Dom Post on Budget

The Dom Post has some advice for Dr Cullen:

The grim reality facing Dr Cullen, however, is that unless today’s Budget contains a circuit-breaker he and his ministerial colleagues can start packing up their ministerial offices …

Prime Minister Helen Clark says the Fairfax poll, showing Labour 27 points behind National, is “totally out of line”. She is wrong. It is a reputable, scientific poll that continues a trend showing voters have become increasingly disenchanted with a Government that preaches to them about what they can eat and how they should discipline their children, but does not trust them to spend their own money.

So very very true. Families are told the Government does not trust them to feed their kids okay, does not trust them to be good parents and does not trust them to spend their own money.

Three years ago Dr Cullen reluctantly agreed to index tax thresholds to the rate of inflation to stop bracket creep shifting more and more middle-income earners into the top tax bracket, but he cancelled what became derisively known as the “chewing gum” tax cuts when the public showed insufficient gratitude.

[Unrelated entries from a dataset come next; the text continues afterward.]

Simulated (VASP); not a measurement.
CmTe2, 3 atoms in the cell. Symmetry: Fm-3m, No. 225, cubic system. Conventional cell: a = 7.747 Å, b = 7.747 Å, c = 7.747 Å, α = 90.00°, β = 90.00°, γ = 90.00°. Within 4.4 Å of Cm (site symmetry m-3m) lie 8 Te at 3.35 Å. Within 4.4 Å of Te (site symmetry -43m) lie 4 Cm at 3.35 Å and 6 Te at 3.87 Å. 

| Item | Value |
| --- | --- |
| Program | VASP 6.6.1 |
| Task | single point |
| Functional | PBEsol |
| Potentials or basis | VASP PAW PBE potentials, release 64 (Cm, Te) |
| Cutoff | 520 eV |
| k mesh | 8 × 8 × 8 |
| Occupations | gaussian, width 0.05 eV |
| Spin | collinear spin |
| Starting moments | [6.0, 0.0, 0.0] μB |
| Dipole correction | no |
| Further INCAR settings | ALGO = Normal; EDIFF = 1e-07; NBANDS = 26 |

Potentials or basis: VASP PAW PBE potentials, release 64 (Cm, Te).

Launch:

Today he will again announce cuts, almost certainly larger than those previously promised, but with National leader John Key having cleverly raised the bar by suggesting a National government would cut taxes by more than $50 a week, the smaller cuts that have been signalled will not meet public expectations.

I commented to a journalist yesterday that John’s casual reference to $50 a week was either calculated genius or thinking aloud, but which ever one it was it has been devastating for Labour in terms of expectations.

Dr Cullen can be expected to point out that larger cuts would increase inflation, pushing up interest rates. But that is not an insurmountable problem. Across the Tasman the new Labor government of Kevin Rudd has honoured its pledge to reduce personal income taxes by A$47 billion over the next four years by curbing the future growth of government spending.

Absolutely. And tax cuts have less of an impact on inflation then extra government spending.

That is an avenue that has long been open to the Clark Government. Since taking office in 1999 government spending has doubled from $36 billion to $72 billion and, according to Mr Key, the number of bureaucrats has increased 37 per cent from just over 26,000 to 36,000.

Some of the increases are due to inflation and some to increases in the population, but Dr Cullen and his colleagues have not applied the same discipline to their spending as businesses and families are forced to do every day to survive.

There was some discipline early on but in the last few years the spending increases has been uncontrolled and more and more on low quality projects. In some Departments bureaucrats have even been told they are to bid for more than they actually want, and then to think up things to spend it on. Seriously.

It is past time for the government to take a more rigorous approach to its own spending. Doing so would increase the money available for tax cuts and reduce their inflationary impact. If Dr Cullen does not do so today, voters can take comfort from the knowledge that National will after the election.

And it adds up pretty quickly. $230 million has been spent on the Electricity Commission. Off memory $150 million on TEC. Close to a billion dollars wasted on low quality tertiary courses. Ministries are now bulging with communication officers, the SSC has been expanding out of sight etc etc.